Dinesh Rambally, MP for Chaguanas West, is one of the most impressive politicians in T&T public life. The first time I saw him speak was at a meet-the-candidate event organised by the Chaguanas Chamber of Commerce and Industry just before the 2020 general election.
My instant impression then was that he was going to win Chaguanas West easily, make a big noise in the house, and that T&T will know him soon.
“He did struggle a little bit with the question I put to him from the floor—why is his leader, Kamla Persad-Bissessar, all over the place with her campaign messaging,” I wrote in a Facebook post shortly after, “but otherwise, he was sharp and impressive.”
“He and Anita Haynes are the future of their party,” was my assessment.

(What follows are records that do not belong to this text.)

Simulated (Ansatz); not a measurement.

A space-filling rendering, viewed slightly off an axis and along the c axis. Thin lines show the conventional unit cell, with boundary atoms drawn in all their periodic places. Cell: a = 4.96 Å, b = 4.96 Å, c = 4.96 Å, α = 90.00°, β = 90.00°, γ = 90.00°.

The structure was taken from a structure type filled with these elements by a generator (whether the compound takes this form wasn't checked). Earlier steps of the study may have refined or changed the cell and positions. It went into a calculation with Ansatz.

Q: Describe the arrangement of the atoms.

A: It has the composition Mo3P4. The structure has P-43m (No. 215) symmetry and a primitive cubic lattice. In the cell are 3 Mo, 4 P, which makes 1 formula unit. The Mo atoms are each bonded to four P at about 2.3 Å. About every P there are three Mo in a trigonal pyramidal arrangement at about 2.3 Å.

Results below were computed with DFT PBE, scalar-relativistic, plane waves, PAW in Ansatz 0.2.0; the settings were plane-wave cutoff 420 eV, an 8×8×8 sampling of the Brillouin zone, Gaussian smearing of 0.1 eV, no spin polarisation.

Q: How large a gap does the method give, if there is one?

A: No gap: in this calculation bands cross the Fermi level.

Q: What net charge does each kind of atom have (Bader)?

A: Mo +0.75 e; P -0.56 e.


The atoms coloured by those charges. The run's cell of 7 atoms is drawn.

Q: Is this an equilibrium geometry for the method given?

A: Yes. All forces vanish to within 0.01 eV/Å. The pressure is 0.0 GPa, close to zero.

Rambally and Haynes are currently alienated from their leader, Kamla Persad-Bissessar, after a public falling out with her over the proposed timing of internal elections and candidate screening, and contested those elections on an alternative slate.
They were roundly defeated. They should probably advise up-and-coming colleagues to avoid the kiss of death from this analyst. I like and get along well with Rambally.
He had me on his show on TV Jaagriti last December to talk about the Guyana/Venezuela border controversy.
However, his take on the centrality of steelpan in T&T culture is one that I disagree with. I’m picking up where I left off last time here on the arguments for and against replacing Columbus’ ships with the steelpan on T&T’s Coat of Arms.
Rambally isn’t the only one who made the argument that I’m about to take issue with, but he was one of the more prominent voices making it.
At the height of the debate about what he described as “the Prime Minister’s out-of-nowhere announcement,” he argued in a commentary piece on August 24 that the tassa drum—which originated in India—deserved an equally prominent place on any redesigned Coat of Arms. “The trident did not originate in Barbados, but it’s on the flag. The British coat of arms has a lion and a unicorn. Lions originated in Africa.
“Thus, the arguments about Trinidad being the point of origin of the steelpan, while tassa (which has been suggested as a co-symbol) originated elsewhere are, to use a legal term, disingenuous.”
I recognise that the argument is more national/cultural than ethnic. Rambally has spoken out against crime in predominantly Afro-Trinidadian areas, and it is clear from close attention to his political activity that his heart is in the right place on inclusiveness. However, music, culture, and nationhood are complex webs.
US Country and Western is also, but not exclusively, black music. Charley Pride and others came long before Beyoncé. Black people have lived in Beyoncé’s Texas and elsewhere in the south before country music. Country and western is who they are.
They are marinated in it by history and culture. Many C&W, pop, and crossover artistes drew heavily on black influences. Elvis and Joe Cocker clearly did. Eminem was regarded by many who know the genre as the best rap artiste of the day.
This is the flaw in Rambally’s otherwise well-researched piece. It seeks separation, where there are complexities of integration. The prime minister himself, in defending the proposal, referenced Jit Samaroo. Steelpan is not an x-Trinidad thing. It is a T&T thing.
Its glorious export to the world and unique contribution to global musicality. To hear the tinkled notes of a steelpan in Milan is to burst with pride on behalf of all of T&T, not just the pan players of east Port-of-Spain.
The danger, for politicians in particular, is that they cannot promote inclusivity by promoting exclusion. And exclusion is what they are advocating if they remove all non-African T&T from the ownership of pan.
The lion is non-native to the British Isles and signifies a characteristic rather than an actuality. The lion, like Columbus’ ships, draws on colonialist, non-native symbolism. It is not comparable to the tassa or its place in T&T cultural life.
Ownership of pan shouldn’t take anything away from the deep cultural importance of the tassa.